Companies from across the business spectrum including manufacturers and financial firms are already undergoing corporate restructurings equivalent to the level of the late 1990s financial crisis - modern Korea’s biggest economic crisis. Not even Samsung Group is exempt from the urgent need to focus on business areas that are most promising and walk away from anything else. It has been selling affiliates considered non-essential, merging overlapping affiliates and departments and even laying off mid-to-high level employees. It has been said that 20 percent of mid-and-high level officials at Samsung Electronics have retired.

Doosan Group made headlines last month when it started laying off newbies who worked for less than a year. After public opinion turned against the heavy industry conglomerate, Doosan Group Chairman Park Yong-maan personally made an apology and promised it wouldn’t happen again.

Major corporate restructurings are expected to continue this year as companies search for new areas of opportunity, inevitably labeled growth engines in Korea.

The global economy remains the biggest risk factor for Korean GDP growth. Although the U.S. economy is steadily recovering with the U.S. central bank expected to gradually increase its key interest rate to 1.25 percent this year, the rest of the world continues to struggle. Europe is stuck in low growth in the 1 percent range while China’s growth is decelerating.

While local consumption has recently been improving, many believe it to be a temporary phenomenon based on government-engineered retail discount promotions. Korea’s ever-growing household debt is also expected to hold spending from increasing.

The year of uncertainties is felt in forecasts made about the main stock exchange.

Local brokerage firms last month projected the Kospi this year to move between 1,700 and 2,300. That’s a huge range, which means even brokerage firms are unsure which direction the stock market will be heading.

While some analysts believe Seoul’s primary market will be stuck in a limited range like this year’s, they are open to the possibility of the market retreating significantly due to the gradual hike in U.S. interest rates as well as the slowing Chinese economy.

“In 2016 there is a strong possibility that risks in the financial market

will spill over to the real economy,” said Kim Hak-gyun, an analyst at KDB Daewoo Securities. “Another burden is the corporate restructuring in Korea, as well as the ongoing deceleration of the Chinese economy and a foreign exchange crisis in emerging markets.”

KDB Daewoo Securities offered the most pessimistic projection for the Kospi as it expects the index to fluctuate between 1,700 and 2,150.

The biggest problem is a decline in Korea’s potential growth rate. This is the maximum growth rate in the mid-to-long term that a country can expand when employing all of its production resources including labor and capital without stoking inflation.

The Korean central bank last month announced the country’s potential growth rate range is between 3 percent and 3.2 percent for the period between 2015 and 2018. This is a drop from the previous outlook for 2013 through 2015, which was between 2.5 percent and 3.5 percent.

The bank also lowered its inflation target for 2016 through 2018 to 2 percent from the previous range of 2.5 percent to 3.5 percent.

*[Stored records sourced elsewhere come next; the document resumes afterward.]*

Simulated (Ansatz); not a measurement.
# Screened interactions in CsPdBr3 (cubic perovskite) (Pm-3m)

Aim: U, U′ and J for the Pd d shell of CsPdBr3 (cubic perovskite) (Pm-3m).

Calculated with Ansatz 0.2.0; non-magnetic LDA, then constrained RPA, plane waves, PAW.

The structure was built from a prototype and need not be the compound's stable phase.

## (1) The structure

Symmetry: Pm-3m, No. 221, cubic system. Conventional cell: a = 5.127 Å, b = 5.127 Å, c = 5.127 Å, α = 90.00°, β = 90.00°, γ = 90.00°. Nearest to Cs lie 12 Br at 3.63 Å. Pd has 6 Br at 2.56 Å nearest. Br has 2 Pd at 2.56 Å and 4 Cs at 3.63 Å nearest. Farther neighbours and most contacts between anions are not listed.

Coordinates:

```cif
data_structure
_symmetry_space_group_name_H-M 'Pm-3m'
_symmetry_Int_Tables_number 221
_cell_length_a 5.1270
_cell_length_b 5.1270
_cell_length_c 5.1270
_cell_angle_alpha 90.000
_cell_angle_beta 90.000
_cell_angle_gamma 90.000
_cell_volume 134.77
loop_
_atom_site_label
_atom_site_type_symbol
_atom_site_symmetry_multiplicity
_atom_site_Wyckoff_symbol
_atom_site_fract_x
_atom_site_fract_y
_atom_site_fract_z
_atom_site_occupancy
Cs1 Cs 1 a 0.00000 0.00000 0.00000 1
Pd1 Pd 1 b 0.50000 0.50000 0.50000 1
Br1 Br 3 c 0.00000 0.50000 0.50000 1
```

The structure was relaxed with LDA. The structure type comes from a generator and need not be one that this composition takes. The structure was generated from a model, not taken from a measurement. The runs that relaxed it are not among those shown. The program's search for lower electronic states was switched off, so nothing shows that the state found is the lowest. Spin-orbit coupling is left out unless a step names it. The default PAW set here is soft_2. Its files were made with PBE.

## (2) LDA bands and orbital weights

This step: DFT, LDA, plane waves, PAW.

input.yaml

That acknowledges the fact that Korea is now officially in a state of low-growth and low-inflation. Yet the government and the central bank remain optimistic that the Korean economy will register growth of more than 3 percent this year.

Private think tanks are betting on smaller expansion this year. Mirae Asset and Shinhan Investment Corporation have a relatively high projection of 3 percent growth for this year. Samsung Securities and Hyundai Securities are also relatively optimistic with a projection of 2.9 percent.

But other think tanks like LG Economic Research Institute and NH Investment & Securities are betting on 2.5 percent.

“We’re in a situation where the domestic economy is in a stalemate while there are still huge uncertainties in the global market,” said Park Jeong-woo, an analyst at Korea Investment and Securities. “There are no countermeasures that could turn around all of these adversities and as a result we won’t be able to avoid low-growth of mid-2 percent.”

LG Economic Research Institute said the economy has no new factors to push up its economic growth.